>>>Only those with no imagination---
Were you even alive then - 1976?
Yes, actually I was alive then, and for quite a few years before that.
I was. Remember that was a time when being able to buy a video & watch it at home was an alien concept (pre-VCR).
Not true. I was shooting video on 1" cartridges in my HS film classes in 1976, and believe it or not, there was a movie sale and rental industry then. It was small, by mail order, and expensive, but it did exist.
If you had said to someone, "Someday you'll be able to sit on a bus and watch a video from 10,000 miles away," they'd probably lock you in a loony bin. Or just say, "You're a nutty nerd - let's give you a wedgie."
I think those reactions had more to do with the goofy grin, flood pants, and the bad haircut you had than anything else. :-P
Computers in 1976 were the size of small rooms,
I think you're a little confused about the whats and whens.
I lusted over SWTP 6809s and various Z/80 systems written up in Popular Electronics throughout the 70s -- too expensive for my paper route level of income. Apple 1s were around by '76, and the first Apple ][s shipped in 1977. Circa 1976 HP donated an old mini to the HS I went to -- it was the size of a four drawer filing cabinet. Apart from that, most of those were smaller than a Selectric typewriter.
Yeah, the Burroughs mainframe at my dad's office years earlier filled up the whole room, but actually, if you knew what you were looking at, you knew most of it was tape drives, line printers, and other stuff.
and they were just beginning to be shrunk to PC size, but they were hard-to-use (no keyboards or screens; they used esoteric switches).
Esoteric? Like the switch on the wall that you turn the light on with? Actually you could get a SWTP terminal with a full QUERTY keyboard and a 40×25 CRT to go with your 6809. Apples -- 1 and ][ -- had real keyboards.

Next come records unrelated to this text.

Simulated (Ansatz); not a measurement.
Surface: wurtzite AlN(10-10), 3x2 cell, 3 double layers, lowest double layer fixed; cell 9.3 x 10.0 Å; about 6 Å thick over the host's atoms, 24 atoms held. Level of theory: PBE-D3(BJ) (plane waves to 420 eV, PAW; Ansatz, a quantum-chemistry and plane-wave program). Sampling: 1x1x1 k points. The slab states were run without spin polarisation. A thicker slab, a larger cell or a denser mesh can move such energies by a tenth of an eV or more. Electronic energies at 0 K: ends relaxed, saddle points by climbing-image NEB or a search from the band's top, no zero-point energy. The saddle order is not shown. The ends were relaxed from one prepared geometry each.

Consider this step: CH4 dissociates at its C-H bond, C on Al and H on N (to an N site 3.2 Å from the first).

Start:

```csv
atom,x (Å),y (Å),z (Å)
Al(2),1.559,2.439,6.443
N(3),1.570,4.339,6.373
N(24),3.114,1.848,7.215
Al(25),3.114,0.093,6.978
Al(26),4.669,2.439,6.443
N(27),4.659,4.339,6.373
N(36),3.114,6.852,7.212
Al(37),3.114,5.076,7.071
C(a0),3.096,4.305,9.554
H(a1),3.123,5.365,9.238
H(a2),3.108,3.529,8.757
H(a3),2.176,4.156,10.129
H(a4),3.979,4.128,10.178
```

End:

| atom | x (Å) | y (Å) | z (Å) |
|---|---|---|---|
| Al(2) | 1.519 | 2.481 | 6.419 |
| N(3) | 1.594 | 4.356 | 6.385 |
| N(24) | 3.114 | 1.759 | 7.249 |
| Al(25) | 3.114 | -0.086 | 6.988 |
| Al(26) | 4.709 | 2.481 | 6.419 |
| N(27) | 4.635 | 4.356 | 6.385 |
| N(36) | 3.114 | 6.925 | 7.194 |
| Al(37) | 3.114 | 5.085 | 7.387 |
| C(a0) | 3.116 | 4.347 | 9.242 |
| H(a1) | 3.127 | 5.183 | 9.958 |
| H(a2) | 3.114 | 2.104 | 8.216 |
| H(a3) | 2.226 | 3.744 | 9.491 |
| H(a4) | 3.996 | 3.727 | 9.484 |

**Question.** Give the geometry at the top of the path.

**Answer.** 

Nobody at the time thought common people (read: uneducated boobs) would have computers with self-assigned addresses. Nobody thought there'd be more than one computer per home, much less 2-3 per person. Most envisioned computers as being like Star Trek - a single unit running the whole house. The number of homes was only 900 million, so having ~4000 million addresses was plenty.
The 1970 Census put the US population at 200M. By 1980 it was 226M. I don't know what the typical household was, say family of four. I think that'd make for a lot fewer homes, but really, what does that have to do with anything?
Again, there were people -- with imagination -- who were anticipating the computer revolution. Not unsurprisingly, they were right.